No CEL but I was getting consistent A0BE, A0BF, A0C0, and A123 codes from the CAS system and 9CAB code from the body module. I also at times got A0B4, A0A9, and A0C1 errors from the CAS system. Always lots of clicking from the passenger footwell area.

Troubleshooting
Replaced the battery (original from 2010). It made the problem much better but still wouldn't always start with the first try, still had clicking in the passenger footwell. I put a battery tender on it since it doesn't get driven often and that didn't change anything.

Checked both engine ground cables (brand new before purchase) and cleaned all contact points. Suspecting bad positive cables somewhere like you, I used jumper cables to go from the battery to jump terminal in the engine back, no change. I do not have the IBS on my negative battery cable.

Ultimately I believe the CAS module is failing due to the consistent codes, possibly caused by bad engine ground that were replaced right before my purchase. I sent my original CAS, a spare CAS, and both keys to Precision ECU for repair/cloning. They reviewed my codes and agreed it sounded like a bad CAS. It's currently on the way back to me so I'll find out soon if it worked.

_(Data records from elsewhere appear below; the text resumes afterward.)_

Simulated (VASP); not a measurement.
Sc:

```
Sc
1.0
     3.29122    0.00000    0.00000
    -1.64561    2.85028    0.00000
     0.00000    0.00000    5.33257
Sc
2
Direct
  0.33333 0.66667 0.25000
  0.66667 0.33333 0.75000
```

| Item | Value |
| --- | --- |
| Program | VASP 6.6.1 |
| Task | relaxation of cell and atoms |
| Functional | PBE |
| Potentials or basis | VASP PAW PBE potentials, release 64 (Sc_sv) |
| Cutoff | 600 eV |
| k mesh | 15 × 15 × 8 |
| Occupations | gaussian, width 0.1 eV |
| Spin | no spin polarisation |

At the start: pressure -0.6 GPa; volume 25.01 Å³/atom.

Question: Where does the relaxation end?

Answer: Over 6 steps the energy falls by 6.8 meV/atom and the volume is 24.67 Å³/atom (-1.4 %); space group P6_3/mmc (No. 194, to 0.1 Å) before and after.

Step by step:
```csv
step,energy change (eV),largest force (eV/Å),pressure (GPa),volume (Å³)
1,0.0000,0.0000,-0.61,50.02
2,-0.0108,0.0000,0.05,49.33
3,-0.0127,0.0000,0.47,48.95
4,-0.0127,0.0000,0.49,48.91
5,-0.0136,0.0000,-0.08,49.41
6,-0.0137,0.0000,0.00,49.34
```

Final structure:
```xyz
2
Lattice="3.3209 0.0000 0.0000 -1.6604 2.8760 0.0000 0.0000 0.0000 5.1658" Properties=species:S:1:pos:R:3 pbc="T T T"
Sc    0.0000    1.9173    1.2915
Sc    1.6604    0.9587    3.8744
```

I would suggest checking all battery cables and connections, IBS, both engine grounds, etc. Make sure the battery cable recall in the passenger footwell fuse box has been completed. Use jumper cables to connect the battery terminals, first just positive, then just negative, to rule out cable issues between the battery and the jump posts. Connect the engine directly to the chassis via a negative jumper cable to test engine grounds. Also, check any stored codes and clear to see what comes back.

Good luck!

Follow up
1+ year later and the car has been perfect since the install of the new CAS module. I bought a good used CAS module on eBay, sent it and my keys to Precision ECU, and it's been perfectly reliable as a daily driver since.

Last edited by hoki06; 03-21-2023 at 06:44 AM..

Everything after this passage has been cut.